All of lore.kernel.org
 help / color / mirror / Atom feed
From: Taylor Blau <me@ttaylorr.com>
To: git@vger.kernel.org
Cc: dstolee@microsoft.com, gitster@pobox.com, martin.agren@gmail.com,
	peff@peff.net, szeder.dev@gmail.com
Subject: [PATCH 4/7] builtin/commit-graph.c: introduce split strategy 'replace'
Date: Mon, 13 Apr 2020 22:04:17 -0600	[thread overview]
Message-ID: <50d2e005ac685ad771e2450222b52474fd3cbde4.1586836700.git.me@ttaylorr.com> (raw)
In-Reply-To: <cover.1586836700.git.me@ttaylorr.com>

When using split commit-graphs, it is sometimes useful to completely
replace the commit-graph chain with a new base.

For example, consider a scenario in which a repository builds a new
commit-graph incremental for each push. Occasionally (say, after some
fixed number of pushes), they may wish to rebuild the commit-graph chain
with all reachable commits.

They can do so with

  $ git commit-graph write --reachable

but this removes the chain entirely and replaces it with a single
commit-graph in 'objects/info/commit-graph'. Unfortunately, this means
that the next push will have to move this commit-graph into the first
layer of a new chain, and then write its new commits on top.

Avoid such copying entirely by allowing the caller to specify that they
wish to replace the entirety of their commit-graph chain, while also
specifying that the new commit-graph should become the basis of a fresh,
length-one chain.

This addresses the above situation by making it possible for the caller
to instead write:

  $ git commit-graph write --reachable --split=replace

which writes a new length-one chain to 'objects/info/commit-graphs',
making the commit-graph incremental generated by the subsequent push
relatively cheap by avoiding the aforementioned copy.
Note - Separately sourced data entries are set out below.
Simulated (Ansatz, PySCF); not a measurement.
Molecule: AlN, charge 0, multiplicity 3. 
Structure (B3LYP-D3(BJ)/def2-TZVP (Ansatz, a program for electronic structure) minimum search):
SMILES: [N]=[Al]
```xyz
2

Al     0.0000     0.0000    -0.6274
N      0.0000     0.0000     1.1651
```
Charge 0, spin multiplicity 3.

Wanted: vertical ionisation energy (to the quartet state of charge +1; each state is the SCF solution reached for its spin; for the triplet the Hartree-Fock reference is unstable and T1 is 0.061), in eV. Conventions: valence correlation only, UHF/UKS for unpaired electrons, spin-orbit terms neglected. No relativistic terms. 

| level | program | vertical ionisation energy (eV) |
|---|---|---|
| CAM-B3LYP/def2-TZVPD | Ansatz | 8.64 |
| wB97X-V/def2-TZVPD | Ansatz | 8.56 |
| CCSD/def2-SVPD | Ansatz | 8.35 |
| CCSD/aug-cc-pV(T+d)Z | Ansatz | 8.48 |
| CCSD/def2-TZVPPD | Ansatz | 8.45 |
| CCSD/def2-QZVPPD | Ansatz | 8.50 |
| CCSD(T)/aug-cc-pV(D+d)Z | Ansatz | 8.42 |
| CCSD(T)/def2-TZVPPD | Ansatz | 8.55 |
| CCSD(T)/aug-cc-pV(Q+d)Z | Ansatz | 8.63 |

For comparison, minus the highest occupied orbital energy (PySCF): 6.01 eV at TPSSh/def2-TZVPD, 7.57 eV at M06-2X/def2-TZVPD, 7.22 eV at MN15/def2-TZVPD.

In order to do this, remove an assumption in 'write_commit_graph_file'
that chains are always at least two incrementals long.

Signed-off-by: Taylor Blau <me@ttaylorr.com>
---
 Documentation/git-commit-graph.txt |  7 ++--
 builtin/commit-graph.c             |  2 ++
 commit-graph.c                     | 53 ++++++++++++++++++++++--------
 commit-graph.h                     |  3 +-
 t/t5324-split-commit-graph.sh      | 19 +++++++++++
 5 files changed, 66 insertions(+), 18 deletions(-)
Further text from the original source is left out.